By Spc. David Dyer, 3-1 Cav.May 26, 2010
The capability of Iraqi Security Forces is paramount to keeping Iraq safe, and U.S. Soldiers are training Iraqi troops to provide that stability and security for their country.
This is the situation at Contingency Operating Location Shocker, where a group of Iraqi Commandos received training in May, 2010, from the Cavalry Scouts of A "Assassin" Troop, 3rd Squadron, 1st Cavalry Regiment, 3rd Heavy Brigade Combat Team, 3rd Infantry Division.

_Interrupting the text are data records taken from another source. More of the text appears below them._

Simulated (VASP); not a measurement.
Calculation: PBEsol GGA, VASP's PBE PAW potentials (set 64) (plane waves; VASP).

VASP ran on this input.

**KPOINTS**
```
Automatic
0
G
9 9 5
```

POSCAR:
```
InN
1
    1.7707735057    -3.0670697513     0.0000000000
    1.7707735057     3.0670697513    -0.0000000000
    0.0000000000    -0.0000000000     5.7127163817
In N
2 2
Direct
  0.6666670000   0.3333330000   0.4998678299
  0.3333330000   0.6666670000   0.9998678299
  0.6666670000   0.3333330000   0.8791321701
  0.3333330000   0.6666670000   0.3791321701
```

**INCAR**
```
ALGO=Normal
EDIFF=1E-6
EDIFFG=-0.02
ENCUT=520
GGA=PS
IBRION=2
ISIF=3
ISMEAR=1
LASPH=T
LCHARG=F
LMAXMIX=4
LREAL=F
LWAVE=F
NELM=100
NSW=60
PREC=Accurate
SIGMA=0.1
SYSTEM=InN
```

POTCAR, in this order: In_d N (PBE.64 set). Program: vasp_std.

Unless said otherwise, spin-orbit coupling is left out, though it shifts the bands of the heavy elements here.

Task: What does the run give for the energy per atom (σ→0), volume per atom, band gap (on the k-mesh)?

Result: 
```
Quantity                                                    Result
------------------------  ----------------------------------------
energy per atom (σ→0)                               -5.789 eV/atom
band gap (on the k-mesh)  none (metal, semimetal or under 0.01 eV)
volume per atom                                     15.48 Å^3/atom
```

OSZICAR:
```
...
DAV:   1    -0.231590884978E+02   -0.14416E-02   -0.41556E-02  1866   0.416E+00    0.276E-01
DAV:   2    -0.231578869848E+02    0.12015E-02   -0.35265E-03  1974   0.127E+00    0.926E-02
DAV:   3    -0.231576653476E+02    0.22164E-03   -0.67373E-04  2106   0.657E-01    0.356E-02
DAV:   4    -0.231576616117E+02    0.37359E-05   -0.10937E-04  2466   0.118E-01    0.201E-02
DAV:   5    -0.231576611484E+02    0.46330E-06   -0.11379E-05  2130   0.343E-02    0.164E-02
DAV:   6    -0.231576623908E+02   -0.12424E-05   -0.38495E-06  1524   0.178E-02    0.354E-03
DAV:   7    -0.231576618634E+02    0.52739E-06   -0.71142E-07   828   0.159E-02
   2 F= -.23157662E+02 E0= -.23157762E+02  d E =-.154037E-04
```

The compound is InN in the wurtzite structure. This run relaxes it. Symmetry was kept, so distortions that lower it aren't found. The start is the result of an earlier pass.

The Iraqi Commandos will return to their units and assist in training fellow soldiers on the tactics they learned from the Assassin Troop Soldiers. This will increase the overall capabilities of the Iraqi Security Forces and lend stability to the government and safety to the population, according to 2nd Lt. Bryan Holder, a platoon leader in A Troop from Houston, Texas.
"It is very important that we help our partners build proficiency levels to the point where they are self-sustainable and trainers become organic to the organization," he said.
The training covered a wide area of subjects, said Sgt. Edward Ford, from Phoenix, Ariz., one of the trainers from A Troop working alongside the Iraqi Commandos,. Vehicle and personnel search techniques, escalation and ethics of force, and checkpoint manning guidelines were just some of the subjects covered.
"We were reinforcing the training that they already received, and improving their overall efficiency," said Ford.
Lt. Abdulkhaleq Abdalqader, 3rd Region's 1st Commando Battalion, one of the Commandos who participated in the reinforcement training, appreciated the relevance of the training.
"Everything about this training was good," he said. "I thought that the search training was very good. The things we learned here have many outside applications. We were able to learn things that will help us to gather more evidence and capture more bad guys."
According to Ford, not in too many other professions can a person be happy in the knowledge that he is teaching himself out of a job.
"It really motivates me to know that they were able to benefit from this course," he said.